David Stuart Davies looks at Candide

David Stuart Davies looks at Candide, the best-known work of the prolific French novelist Voltaire.

Candide (1759) is a bright, colourful literary firework display of a novella. With cunning wit and biting satire, Voltaire (1694 -1778) exposes many truths about man’s condition. The author’s main target for criticism is to lampoon the philosophical stance perpetrated by the German philosopher Gottfried Wilhelm Leibniz whose theory was that our Universe is the best possible one that God could have created, an optimistic viewpoint that leads man to be self-satisfied and indolent, accepting the Leibnizian mantra that ‘all is for the best in the best of all possible worlds’. Through this rite of passage story, with the central character Candide, a naïve and impressionable young man, Voltaire attacks and ridicules this theory.

The novella, which was originally published in French, begins with Candide living a sheltered existence, brought up in the household of a powerful Baron. Candide is an open-minded innocent, whose tutor, Pangloss, has instilled in him the belief that we must take what life offers us without question, for ‘all is for the best’. Voltaire cleverly emphasises the nature of these two characters in their names: Candide from the Latin ‘candidus’ meaning ‘white’ for the pure and innocent protagonist; and ‘Pangloss’ meaning ‘all-tongue’ for the blabbing philosopher.
When Candide’s love for the Baron’s rosy-cheeked daughter is discovered, much to the father’s rage, the young man is cast out to make his own way in the world. It is now that he experiences the realities of life, leading him to a slow and painful disillusionment as he witnesses and undergoes great hardships, so different from his secure and pampered existence in the Baron’s castle.

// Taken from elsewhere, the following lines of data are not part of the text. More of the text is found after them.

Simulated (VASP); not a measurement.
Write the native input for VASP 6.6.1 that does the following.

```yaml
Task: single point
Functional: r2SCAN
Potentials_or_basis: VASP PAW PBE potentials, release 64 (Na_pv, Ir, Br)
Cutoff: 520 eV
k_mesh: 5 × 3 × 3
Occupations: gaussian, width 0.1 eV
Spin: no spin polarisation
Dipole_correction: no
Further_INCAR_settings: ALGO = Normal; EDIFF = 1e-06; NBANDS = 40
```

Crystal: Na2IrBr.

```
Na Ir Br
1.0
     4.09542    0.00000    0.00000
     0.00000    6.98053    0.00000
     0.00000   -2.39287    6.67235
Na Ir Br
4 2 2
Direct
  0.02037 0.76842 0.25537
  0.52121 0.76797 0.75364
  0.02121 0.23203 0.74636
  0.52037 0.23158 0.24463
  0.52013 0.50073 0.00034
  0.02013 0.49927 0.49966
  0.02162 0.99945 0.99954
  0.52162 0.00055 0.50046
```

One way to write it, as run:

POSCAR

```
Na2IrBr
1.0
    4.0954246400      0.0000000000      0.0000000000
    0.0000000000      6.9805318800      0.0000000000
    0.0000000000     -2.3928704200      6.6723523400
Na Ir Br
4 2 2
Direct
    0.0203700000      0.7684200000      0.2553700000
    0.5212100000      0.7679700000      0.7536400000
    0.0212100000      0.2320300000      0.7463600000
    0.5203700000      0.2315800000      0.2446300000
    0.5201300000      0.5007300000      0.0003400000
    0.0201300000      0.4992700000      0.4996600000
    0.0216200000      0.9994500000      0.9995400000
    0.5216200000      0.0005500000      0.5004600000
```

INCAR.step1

Along with various companions, Candide begins a breathless tour of Europe, South America and Asia, as an outrageous series of disasters befall them – earthquakes, syphilis, a brush with the Inquisition, murder – all sorely testing the young hero’s optimism. The story moves at an exciting pace, carrying the reader along as though enjoyed on a speedy fairground ride. Candide does not try to be a realistic novel: the narrative proceeds by means of incredible coincidences and enormous reversals of fortune; characters are left for dead, and then improbably revived a few pages later when the argument requires their recall. In this genre, the participants are even more subject than usual to the whims of the puppeteer-novelist, who requires them to be here to demonstrate this, and there to demonstrate that.

Although his painful experiences in the real, and in Voltaire’s assessment, the cruel world gradually erodes Candide’s optimistic belief, he and his companions display an instinct for survival that gives them hope in an otherwise sombre setting. At the conclusion of the novel, they all retire together to a simple life on a small farm and it is here that they discover that the secret of happiness is ‘to cultivate one’s garden,’ a practical philosophy that excludes excessive idealism. The message is quite simply timeless. While this tale has a strong philosophical message, it is also remarkably entertaining – a rare combination of elements that bear witness to the brilliance of the author.

Candide is presented as a kind of pilgrim who makes a progress as a result of the catalogue of calamities inflicted upon him by the author; but those around him including the deluded Pangloss, remain as they are when first presented. Pangloss, despite relentless evidence against his Leibnitzian view that the world demonstrates a ‘pre-established harmony’, is defiantly foolish to the end: ‘I have always abided by my first opinion . . . for, after all, I am a philosopher; and it would not become me to retract my sentiments.’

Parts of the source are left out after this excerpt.